Alphabet Inc’s Strong 23% Revenue Growth Offset By High Costs
At its earnings call today, AI turned out to be the focus of Alphabet Inc’s presentation. The company believes that all of its products will use Artificial Intelligence to improve user experience and bring smaller companies forward in its advertising. Alphabet Inc (NASDAQ:GOOG) reports Revenue of $136 Billion for the Fiscal Year 2018 which is up by 23% Year-over-Year. The company’s Revenues also grew YoY for the fourth quarter, standing at $39 Billion after a 22% growth. However, as expected, the group’s operating costs also grew, and as a result, its margins declined.
Alphabet Inc Reports $136 Billion Revenue For FY18 For A 23% Growth; Group’s Cost Of Revenues Also Increase To $110 Billion, Leading To A Decrease In Operating Margin
Due to a cost increase, despite the fact that Alphabet’s Revenue grew by 23% over the year, the group’s Operating Income grew only by 175 million or 0.6%. According to Alphabet’s management, the driving force behind this expense increase is Google related expenses, The primary drivers behind this are content acquisition costs for YouTube, YouTube Premium and YouTube TV.

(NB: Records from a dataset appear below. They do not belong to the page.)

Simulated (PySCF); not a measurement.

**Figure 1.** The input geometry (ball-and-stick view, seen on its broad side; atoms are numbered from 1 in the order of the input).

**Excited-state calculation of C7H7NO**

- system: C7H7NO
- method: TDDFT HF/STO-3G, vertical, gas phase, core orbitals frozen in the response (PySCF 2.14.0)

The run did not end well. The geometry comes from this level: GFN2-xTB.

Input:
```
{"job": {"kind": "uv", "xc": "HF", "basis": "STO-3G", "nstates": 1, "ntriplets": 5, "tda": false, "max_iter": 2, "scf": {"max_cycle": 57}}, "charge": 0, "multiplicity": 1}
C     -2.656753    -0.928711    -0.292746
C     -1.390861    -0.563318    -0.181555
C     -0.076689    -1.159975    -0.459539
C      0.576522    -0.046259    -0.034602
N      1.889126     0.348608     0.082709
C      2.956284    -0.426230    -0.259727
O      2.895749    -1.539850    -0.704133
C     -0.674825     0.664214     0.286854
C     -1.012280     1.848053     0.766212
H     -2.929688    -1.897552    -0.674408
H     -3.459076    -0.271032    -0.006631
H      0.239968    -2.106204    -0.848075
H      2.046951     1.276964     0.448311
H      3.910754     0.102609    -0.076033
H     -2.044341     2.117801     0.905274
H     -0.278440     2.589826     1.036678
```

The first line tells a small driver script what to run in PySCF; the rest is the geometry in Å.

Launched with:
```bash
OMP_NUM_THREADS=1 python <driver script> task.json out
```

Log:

Alphabet (NASDAQ:GOOG) remains optimistic about YouTube, as Google’s CEO Sundar Pichai mentioned how not only are content producers using unique methods to promote content but also how user engagement with the platform is also high. Mr. Pichai also believes that YouTube is a long-term opportunity and he hopes that Google can serve user needs of using the platform to acquire information and learn new things effectively.
Despite static year-over-year Operating Income, Other Income helped Alphabet’s Net Income grow to $30 Billion annually and to $8.9 Billion quarterly. Google’s Traffic Acquisition Costs (TAC) grew to $7 Billion driven by mobile search as mentioned above. Network TAC rate for Google declined due to programmable business. The biggest driver behind Alphabet’s Operating Expenses was R&D, reflected primarily by an increase in headcount. Headcount stood at 98,771, with the yearly increase consisting of engineers and product managers.
Google Remains Optimistic On YouTube As R&D Drives Up Alphabet Inc’s Operating Expenses – Company Will Utilize Machine Learning Across All Of Its Products Over The Coming Year
The biggest red flag in Alphabet(NASDAQ:GOOG)’s Q4 and FY18 earnings call is its Operating expense, which as mentioned above, eats into the company’s sizable revenue gain over the year. In addition to new engineering hires driving up this expense, Alphabet’s valuation of Other Bets for accrued compensation also increases R&D. Mr. Pichai remained optimistic about this increase and claimed that Google’s focus on hardware as a driver for its computing ecosystem (which also contributes to lower Operating Margins) improves the user experience. He used the variety of services offered by Google Home Hub as an example.
Alphabet’s Revenue growth for 2018 was powered by eight products with 1 Billion users each. Mr. Pichai also highlighted the potential of Machine Learning to improve nearly every Google product out there. Not only will it allow smaller companies to target Google’s large user base through advertisements, but it will also allow the company to moderate the content on YouTube. Google’s Operating Margin stands at 21% for 2018’s fourth quarter, down from 24% for the third quarter.
Other Bets earned Google $525 million in Revenue over the year, up by 25%. However, operating loss for the segment was also up to $3.4 Billion. Revenues from US continued to contribute the greatest to Alphabet(NASDAQ:GOOG)’s overall Net Sales and stood at $19 Billion for the fourth quarter. Heading forward, Google believes that TAC will go up as operating in the mobile space continues to be costly. Additionally, the company also believes that costs related to headcount will stabilize over the year.